Ben Greeno is a cheat. It’s not that he bowls deliberate no balls, or has affairs, or looks over your shoulder during poker games (as far as I know). He doesn’t, I assume, take dives in boxing matches, defraud international financial institutions or not pay his car insurance. He’s not a cheat in that sense.
No, Ben Greeno is a cheat because he claims to run a simple supperclub. You know, the sort that’s springing up all over London, staffed by excellent amateur chefs and run in a slightly chaotic but extremely fun manner. He does not.
With experience at everyone’s favourite restaurant that they haven’t been to, Noma, and big plans of his own Stateside, Ben is no amateur (even if he clearly loves his food). Do you own a water bath for slow cooking an egg over more than an hour? Have you ever served said egg, as your third course, with snails and wild garlic, its texture like good giant frogspawn, its yolk otherworldly? I didn’t think so.
Do you have the time, inclination and skill to prepare Jerusalem artichokes so they look like scallops, coat them in butter and tweezer them, salty, onto a plate alongside glorious hazlenuts, giving the whole the appearance of a Japanese garden? I don’t (especially not the skill).
When we have mackerel at home, Cute Letts and I, we tend to grill it or bake it whole. It’s delicious. If we’re feeling particularly ambitious, we might try to make a ceviche. But it would be a rare day that saw us attempt to present it raw with nasturtium flowers and dill cucumber pickle.
On the other hand, everyone can do pork belly, can't they? It’s easy. Cook it for ages with the right amount of salt and you’re bound to produce a winning dish. Cooking it like Ben Greeno does however, is not quite so straightforward. The pork tasted extraordinary – that’s almost a given here. But the ‘pickled walnut crumble’ topping it was absurdly good: pickled walnuts, blitzed crackling and some breadcrumbs created a salt and sour extravaganza that perfectly complemented the sweet pork. Broccoli worked beautifully with the dish.
I can’t cook desserts at all, so I won’t even pretend that I’d attempt something like Ben’s apple concoction. It was excellent by normal standards, but probably my least favourite dish of the night, given what had gone before. An attempt to do too much with too little perhaps. Apple in lots of different shapes is still apple, and the long, cylindrical pieces proved a real challenge, not giving into spoon work and having to be eaten more or less whole. They were tasty, sweet with muscovado and lightly spiced, but for me, slightly underwhelming.

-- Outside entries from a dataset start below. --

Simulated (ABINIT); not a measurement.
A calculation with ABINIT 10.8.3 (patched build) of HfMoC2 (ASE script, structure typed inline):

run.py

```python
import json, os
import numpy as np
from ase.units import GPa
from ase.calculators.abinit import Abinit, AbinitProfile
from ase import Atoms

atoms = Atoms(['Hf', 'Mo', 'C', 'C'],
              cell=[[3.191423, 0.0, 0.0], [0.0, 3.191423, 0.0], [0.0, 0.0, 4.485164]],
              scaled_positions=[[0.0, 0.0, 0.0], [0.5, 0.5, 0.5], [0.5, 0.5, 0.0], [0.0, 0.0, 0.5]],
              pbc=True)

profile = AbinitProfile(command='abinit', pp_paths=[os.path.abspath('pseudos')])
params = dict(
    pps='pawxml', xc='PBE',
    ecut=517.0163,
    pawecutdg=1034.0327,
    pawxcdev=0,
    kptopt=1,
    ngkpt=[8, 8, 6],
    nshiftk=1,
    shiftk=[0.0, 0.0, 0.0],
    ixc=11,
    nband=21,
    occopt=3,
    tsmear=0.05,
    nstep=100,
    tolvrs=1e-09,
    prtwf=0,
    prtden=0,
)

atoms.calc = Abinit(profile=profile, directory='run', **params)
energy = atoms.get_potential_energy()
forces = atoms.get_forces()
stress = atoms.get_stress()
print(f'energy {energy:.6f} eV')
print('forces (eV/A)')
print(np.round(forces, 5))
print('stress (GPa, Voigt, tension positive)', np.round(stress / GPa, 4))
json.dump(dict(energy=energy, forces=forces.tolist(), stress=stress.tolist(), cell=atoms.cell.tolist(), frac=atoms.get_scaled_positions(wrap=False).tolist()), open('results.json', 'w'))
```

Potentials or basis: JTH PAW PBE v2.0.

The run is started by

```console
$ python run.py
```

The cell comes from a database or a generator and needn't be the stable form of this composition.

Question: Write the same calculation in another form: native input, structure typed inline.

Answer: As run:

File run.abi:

No matter, salty caramel on teaspoons more than made up for any lingering disappointment.
Supper clubs are generally about atmosphere first and food a close second (certainly in my limited experience at three of them). Ben Greeno’s was about food first, but the atmosphere was brilliant too, helped by the warm-up glass of cider. Everyone had brought plenty of wine, which helped. Excellent company from guests including 360 degrees cheese and Ben’s delightful next door neighbour added to the charm, while Ben proved a genial host. We left at about eleven, but would have liked to stay much later. Others, I assume, did.
Supperclubs like this rather screw up my marking system. The only other one I’ve reviewed seemed so good that it deserved a 9/10, bearing in mind that supperclubs are not, nor should be, marked as if they were comparable to restaurants. But by that rationale, Ben would probably deserve a 10. My only disappointing supperclub visit occurred well before this blog started. It would probably have received a 5 by these standards.
I’m going to cop out and not give this one a mark. Ben Greeno’s is a terrific supperclub, but I don’t think he’s really competing against other places that are so-called. For £35, you get excellent restaurant-quality food, professionally presented, produced and served. I’d get down there fast if I were you. It won’t last forever.